Additional Settings
Besides the filter, aggregation, and functions in Formula Editor, there are also three additional functionalities available in Dataset Builder. These three functions "Show data", "LOCF" and "AutoRefresh" are described in detail in the sections below.
The Column only for filtering - "Show data"
In the same section as aggregation and grouping functions also the setting Show data can be found. If you are disabling this option all defined filters and aggregations defined for this column are applied to the query but the resulting data for this column will not be returned.
Filtering data instead of the result
On SF Platform all filters defined in a dataset are applied to the result of the query (HAVING clause in SQL terms). But there is a little trick to be able to apply filters on data before grouping and aggregation (WHERE clause in SQL terms).
As you maybe already expected the Show data option is the solution. Usually, if there is a grouping or aggregation applied on one of the columns all other columns also have to apply one of these. But this doesn't hold true for columns that do not return data. So for these columns filters are applied to the result if there is any grouping or aggregation defined, or it is applied to the data itself if it is not.
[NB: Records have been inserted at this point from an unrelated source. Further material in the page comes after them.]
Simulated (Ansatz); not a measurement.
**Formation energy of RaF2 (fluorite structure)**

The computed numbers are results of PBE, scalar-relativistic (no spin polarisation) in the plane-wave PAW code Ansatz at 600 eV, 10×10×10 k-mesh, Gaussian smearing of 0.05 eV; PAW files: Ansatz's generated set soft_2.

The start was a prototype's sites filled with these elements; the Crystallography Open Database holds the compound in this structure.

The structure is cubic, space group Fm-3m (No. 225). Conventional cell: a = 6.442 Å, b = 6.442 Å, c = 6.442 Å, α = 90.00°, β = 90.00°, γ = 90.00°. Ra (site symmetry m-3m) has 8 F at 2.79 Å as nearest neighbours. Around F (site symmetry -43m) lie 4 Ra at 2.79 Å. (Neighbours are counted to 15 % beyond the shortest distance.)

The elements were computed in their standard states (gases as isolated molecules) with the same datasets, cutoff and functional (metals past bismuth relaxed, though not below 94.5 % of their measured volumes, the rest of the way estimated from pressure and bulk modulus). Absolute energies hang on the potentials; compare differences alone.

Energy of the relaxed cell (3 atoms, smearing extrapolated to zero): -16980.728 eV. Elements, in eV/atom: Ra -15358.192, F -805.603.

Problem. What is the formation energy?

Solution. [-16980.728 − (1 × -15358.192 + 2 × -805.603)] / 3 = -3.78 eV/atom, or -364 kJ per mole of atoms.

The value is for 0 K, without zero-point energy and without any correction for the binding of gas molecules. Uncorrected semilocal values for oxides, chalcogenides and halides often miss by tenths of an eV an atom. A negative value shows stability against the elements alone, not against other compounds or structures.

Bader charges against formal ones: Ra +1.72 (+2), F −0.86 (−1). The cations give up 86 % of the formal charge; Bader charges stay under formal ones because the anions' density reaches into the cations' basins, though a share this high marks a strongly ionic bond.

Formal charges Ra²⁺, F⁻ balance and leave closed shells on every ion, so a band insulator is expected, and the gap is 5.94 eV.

If you want to have the result of a column, but you also want to filter on the data instead of the result after grouping/aggregation, then just add this column two times and use one for computation (Show data- enabled + grouping/aggregation) and one for filtering (Show data disabled).
Example
For a better understanding let's have a look at an example. In this example, we want to analyze the weekly compressed data volume inserted and the number of messages which are inserted within this month. But we want to do this analysis only for messages which contained exactly 1 event.
In the picture below you can see the dataset we prepared for this analysis. At this stage, it only includes all necessary columns and is filtered for this month.
You can see that most of the messages only include 1 event, but there are also some messages which contain many events (see row 11).
Let's apply all groupings and aggregations. These are grouping the Timestamp column by "Week", summing up all values in "Compressed size" and counting all rows in "Inserted events". The result for this you can see below.
But in this case, we did the analysis of overall messages and not only for those containing only 1 event.
If we are adding now an additional filter "= 1" to the "Inserted event" column then we do not see any result. The reason for this is that the filter is applied to the result of the aggregation. And as we can see in the previous picture none of these results (19, 2718, 3) are fulfilling this condition.
To change the dataset according to our requirements we have to add an additional column for "Inserted events". Here we have to disable the "Show data" option and do not apply any grouping or aggregation. So the filters defined for this column are applied to the data before grouping and aggregation. We remove the filter from the previous "Inserted events" column and add it to the new one.
Now we get the desired results. In this analysis now only rows with "Inserted event = 1" are used for calculating the aggregations.
Gap filling - "LOCF" (Timescale only)
Another very useful feature in our Dataset Builder is gap filling. If you are combining multiple columns (especially if they are from different events) it will happen that there are entries in the datasets which are empty.
In some cases, it makes sense to fill up these gaps within a column. e.g. if your machines only send changes of their state. Because these attributes do not change in between and are therefore not sent in a frequent manner. But for some analyses or visualisations you maybe want to have entries in each row.
To do this gap-filling you have to enable the LOCF (Last Observation Carried Forward) option in the Dataset Builder. This fills up the empty entries with the previous entry in respect of time. So sorting doesn't have any influence on the gap filling. In the picture below you can see our previous dataset using the gap-filling feature.
This feature is only available in environments using the Timescale database.
When is gap-filling applied?
One thing to know about the gap-filling in combination with filters, aggregations, and groupings is the order of applying these things to the data.
Usually, groupings and aggregations are applied first, then all filters (except you are doing the trick with disabling Show data; see Filtering data instead of results above), and then the gap-filling is applied.
Previous value
Some datapoints are not sent in a frequent manner and then it can be the case that a dataset doesn't have an initial value, or even no value for the selected timeframe. To give a solution for this problem we added the possibility to use "Previous Value". When this feature is activated for a datapoint, the first occurrence of a value, before the datasets timeframe is used.
The "Previous Value" can also be combined with gap-filling in order to have a value for each row of the dataset (provided that the datapoint ever received data).
If the selected datapoint never received data before the timeframe of the dataset "No data" will still be shown.
It is strongly suggested to use a timestamp column with a filter when using this feature!
Auto refresh in dataset editor
In the Dataset editor, you have the possibility to disable the auto-refresh behavior through the "AUTOREFRESH" toggle button. When the auto-refresh is deactivated, the data will not be reloaded when different actions are made at the dataset level like (columns, filters, or aggregations updates). But you can manually trigger a refresh from the button available at the top-right of the dataset editor . This button will be colored in red when the auto-refresh is deactivated.